Farmers opt into selling green credits for practical and profitable reasons

The ability to capture carbon has created a new carbon-credit market. In farming terms, this means encouraging and funding no-till farming methods, changes in manure storage, and changes in feed programs.

Alistair Handley, vice president of Carbon Credit Solutions Inc., spoke about the role of his company as the middle person connecting farmers who capture carbon with industrial companies who purchase carbon credits.

“We enter into contracts with people who are able to supply us with data or evidence of activities that can result in a marketable commodity.”

Handley said the provincial government announced recently that it will restrict farmers from being able to “claim credits on historical years.” They are currently allowed to go back to 2002 in order to be able to earn income on the years that they have been using no-till methods.

In terms of any ethical or conflicting views, Handley mentions that it is the farmers’ decision to “commodify” their no-till methods.

Handley continued that large final emitters in Alberta who have bought carbon credits must reduce the amount of carbon they emit or they face a $15 million penalty. This money, which is given to the government, is then put into a fund used to contribute to research and development projects, a carbon storage project or the funding of other green, energy projects.

Ivan Ortlieb formerly worked in the carbon credit industry. He spoke to farmers in regards to the process of receiving carbon credits.

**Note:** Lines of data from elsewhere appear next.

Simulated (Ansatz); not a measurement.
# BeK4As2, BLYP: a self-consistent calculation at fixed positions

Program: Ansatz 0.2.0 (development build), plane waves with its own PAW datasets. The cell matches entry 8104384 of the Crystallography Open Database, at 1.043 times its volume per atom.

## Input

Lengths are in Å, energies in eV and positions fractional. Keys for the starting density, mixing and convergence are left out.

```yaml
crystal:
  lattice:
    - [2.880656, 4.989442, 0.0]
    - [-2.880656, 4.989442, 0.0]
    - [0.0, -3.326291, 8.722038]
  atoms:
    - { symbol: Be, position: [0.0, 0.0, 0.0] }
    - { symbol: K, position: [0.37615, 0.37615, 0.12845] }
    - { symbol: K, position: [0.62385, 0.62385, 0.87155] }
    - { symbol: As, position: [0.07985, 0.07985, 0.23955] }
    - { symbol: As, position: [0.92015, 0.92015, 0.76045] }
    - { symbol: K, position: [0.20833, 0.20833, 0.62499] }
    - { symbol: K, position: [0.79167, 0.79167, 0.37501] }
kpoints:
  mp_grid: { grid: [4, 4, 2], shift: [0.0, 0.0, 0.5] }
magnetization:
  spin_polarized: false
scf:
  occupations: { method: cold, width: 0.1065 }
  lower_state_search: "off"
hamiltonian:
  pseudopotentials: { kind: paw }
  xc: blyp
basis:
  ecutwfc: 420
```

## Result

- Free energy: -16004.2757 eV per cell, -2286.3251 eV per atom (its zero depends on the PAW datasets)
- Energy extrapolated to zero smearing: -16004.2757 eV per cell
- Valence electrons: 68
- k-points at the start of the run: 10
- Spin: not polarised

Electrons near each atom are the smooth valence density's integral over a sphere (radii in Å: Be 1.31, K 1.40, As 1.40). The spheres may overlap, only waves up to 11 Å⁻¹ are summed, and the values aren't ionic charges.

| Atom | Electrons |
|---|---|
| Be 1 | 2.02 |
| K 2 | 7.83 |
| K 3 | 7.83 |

Ortlieb said that farmers would be skeptical of the carbon capture industry because of previous programs from the government where the farmers had to account for their yields. This program resulted in confusion regarding finances.

The farmers were also wondering whether the credit values would “double.” Another doubt of the farmers was whether the carbon capture market would even exist in a few years.

Mark Poffenroth, a farmer who has a grain farm east of Calgary, said, “It was really easy to move into the carbon capture program because my eligibility was already present before the program even started.”

Poffenroth talked about the success of others who have dealt with the industry and its growing popularity.

He said that over the past 10 years, the number of farmers engaged in no-till farming practices has increasingly grown.

The reason for the growth in no-till farming as well as other credit-creating practices, include the revenue generated from carbon credits, he says, adding that practical issues such as increased fuel costs, operating costs and labour have also contributed to the trend.